Once we have computed the bin averages $\overline{X}_i$, getting the SEM is straightforward: we can simply treat $\overline{X}_i$ as an uncorrelated time series. In other words, we can compute the SEM by using equation (1) and (2)!

Let's implement this.

In [6]:
BIN_SIZE = 2000

Exercise

  • Determine the maximally possible number of bins of size BIN_SIZE with the data in time_series_1, and store it in a variable N_BINS.
  • Create a numpy array called bin_avgs of length N_BINS.
  • Compute the bin averages of time_series_1 and store them in bin_avgs.
In [7]:
N_BINS = N_SAMPLES // BIN_SIZE
bin_avgs = np.zeros(N_BINS)
for i in range(N_BINS):
    bin_avgs[i] = np.average(time_series_1[i * BIN_SIZE:(i + 1) * BIN_SIZE])

Exercise

Compute the average of all bin averages and store it in avg. This is the overall average, our best guess for the measured quantity. Furthermore, compute the standard error of the mean using equations (1) and (2) from the values in bin_avgs and store it in sem.

In [8]:
avg = np.average(bin_avgs)
sem = np.sqrt(np.sum((bin_avgs - avg)**2) / (N_BINS - 1.5) / N_BINS)
In [9]:
print(f"Best guess for measured quantity: {avg:.3f}")
print(f"Standard error of the mean: {sem:.3f}")
Best guess for measured quantity: 13.362
Standard error of the mean: 0.042

Now we already have an estimate on how precise our simulation result is. But how do we know if we chose the appropriate bin size? The answer is, we can perform binning analysis for many different bin sizes and check when the SEM converges. For that we would like to define a function that does the binning analysis in one go.

Exercise

Define a function called do_binning_analysis that takes as arguments data (a numpy array containing the samples) and bin_size and returns the estimated SEM. You can reuse your code from the previous exercises and adapt it to be part of the function.

In [10]:
def do_binning_analysis(data, bin_size):
    n_samples = len(data)
    n_bins = n_samples // bin_size
    bin_avgs = np.mean(data[:n_bins * bin_size].reshape((n_bins, -1)), axis=1)
    return np.std(bin_avgs, ddof=1.5) / np.sqrt(n_bins)

Exercise

Now take the data in time_series_1 and perform binning analysis for bin sizes from 3 up to 5000 and plot the estimated SEMs against the bin size with logarithmic x axis. Your SEM estimates should be stored in a numpy array called sems.

In [11]:
sizes = np.arange(3, 5001, dtype=int)
sems = np.zeros(5001 - 3, dtype=float)
for s in range(len(sizes)):
    sems[s] = do_binning_analysis(time_series_1, sizes[s])

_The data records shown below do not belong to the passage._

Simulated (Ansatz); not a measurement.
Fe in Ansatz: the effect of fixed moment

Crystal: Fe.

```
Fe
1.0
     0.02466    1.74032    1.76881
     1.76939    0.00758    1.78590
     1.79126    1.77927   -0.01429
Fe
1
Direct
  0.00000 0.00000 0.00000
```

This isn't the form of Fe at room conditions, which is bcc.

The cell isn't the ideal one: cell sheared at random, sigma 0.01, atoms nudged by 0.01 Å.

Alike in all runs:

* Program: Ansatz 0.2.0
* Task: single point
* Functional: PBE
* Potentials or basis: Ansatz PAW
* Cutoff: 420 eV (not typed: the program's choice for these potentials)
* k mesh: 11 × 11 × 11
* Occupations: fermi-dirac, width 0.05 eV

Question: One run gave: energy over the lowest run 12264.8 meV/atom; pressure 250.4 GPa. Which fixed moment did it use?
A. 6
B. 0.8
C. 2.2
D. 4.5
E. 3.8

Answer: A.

plt.figure(figsize=(10, 6))
plt.plot(sizes, sems, "x")
plt.xscale("log")
plt.xlabel("$N_B$")
plt.ylabel("SEM")
plt.show()

You should see that the series converges to a value between 0.04 and 0.05, before transitioning into a noisy tail. The tail becomes increasingly noisy, because as the block size increases, the number of blocks decreases, thus resulting in worse statistics.

To extract the correct SEM from this plot, we can fit an exponential function to the first part of the data, that doesn't suffer from too much noise.

In [12]:
from scipy.optimize import curve_fit

# only fit to the first couple of SEMs
CUTOFF = 600

# sizes of the corresponding bins
sizes_subset = np.arange(3, 3 + CUTOFF, dtype=int)

def fit_fn(x, a, b, c):
    return -np.exp(-a * x) * b + c

fit_params, _ = curve_fit(fit_fn, sizes_subset, sems[:CUTOFF], (0.05, 1, 0.5))

fit_sems = fit_fn(sizes, *fit_params)

# compute analytical solutions for AR(1) process
AN_SIGMA_1 = np.sqrt(EPS_1 ** 2 / (1 - PHI_1 ** 2))
AN_TAU_EXP_1 = -1 / np.log(PHI_1)
AN_SEM_1 = np.sqrt(2 * AN_SIGMA_1 ** 2 * AN_TAU_EXP_1 / N_SAMPLES)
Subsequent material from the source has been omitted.